Substitute 1:  Boys and girls, you say the Pledge of Allegiance every day at the beginning of 
                     each school day. But do you really know what the words to the Pledge mean?
                     Let's break the Pledge into phrases to see what each phrase means.
                     Boys, you say the pledge, and girls, you tell us what each phrase means.                      

(The following phrases were taken from "Our America"  published   by Abeka)

Boys:            I pledge allegiance....

Girls:             I promise to be true

Boys:            to the flag of the United States of America.....

Girls:            to  my flag and to my country.

Boys:            and to the Republic for which it stands.......

Girls:            and to the people this country was created for.

Boys:            one nation under God........

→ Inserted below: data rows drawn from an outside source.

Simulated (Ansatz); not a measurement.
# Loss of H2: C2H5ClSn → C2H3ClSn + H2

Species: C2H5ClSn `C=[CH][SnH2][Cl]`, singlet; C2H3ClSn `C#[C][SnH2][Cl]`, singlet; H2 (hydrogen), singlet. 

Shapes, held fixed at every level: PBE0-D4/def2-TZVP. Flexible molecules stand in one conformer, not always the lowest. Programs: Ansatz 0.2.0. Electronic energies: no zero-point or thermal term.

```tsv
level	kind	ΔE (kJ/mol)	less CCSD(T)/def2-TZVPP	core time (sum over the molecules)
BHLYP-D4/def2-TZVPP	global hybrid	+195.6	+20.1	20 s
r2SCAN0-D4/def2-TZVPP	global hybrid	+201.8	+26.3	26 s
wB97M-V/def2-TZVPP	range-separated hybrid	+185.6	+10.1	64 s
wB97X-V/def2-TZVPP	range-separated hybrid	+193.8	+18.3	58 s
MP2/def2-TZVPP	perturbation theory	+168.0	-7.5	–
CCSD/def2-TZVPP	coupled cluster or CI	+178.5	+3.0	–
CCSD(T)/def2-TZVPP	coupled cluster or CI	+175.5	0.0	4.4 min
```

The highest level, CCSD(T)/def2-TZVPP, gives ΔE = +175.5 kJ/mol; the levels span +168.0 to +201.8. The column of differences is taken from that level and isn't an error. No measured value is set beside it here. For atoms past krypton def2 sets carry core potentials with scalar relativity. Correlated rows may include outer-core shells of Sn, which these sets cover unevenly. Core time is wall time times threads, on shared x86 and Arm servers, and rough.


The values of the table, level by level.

Girls:            one country blessed by God

Boys:             indivisible........

Girls:             which should not be divided

Boys:             with liberty

Girls:              with freedom

Boys: :            and justice

Girls:              and fairness

Boys:              for all.

Girls:              for every person.

Narrator:         Mrs. Green has taught us how to sign the words to the Pledge of Allegiance.

                            SING: "I PLEDGE ALLEGIANCE TO THE FLAG" 
                                             ( See original script for link.) 
                         (If possible, also have the children learn the Pledge in sign language.)

Old Glory 1:    Some people call the flag Old Glory, others call it the Star-Spangled Banner,
                       but whatever they  call it, it is our flag, the flag of the United States of America. 
                       Today we are remembering what the flag stands for.  We think of those who 
                       fought for us in other countries to keep us free, and we know some of those 
                       soldiers did not come back.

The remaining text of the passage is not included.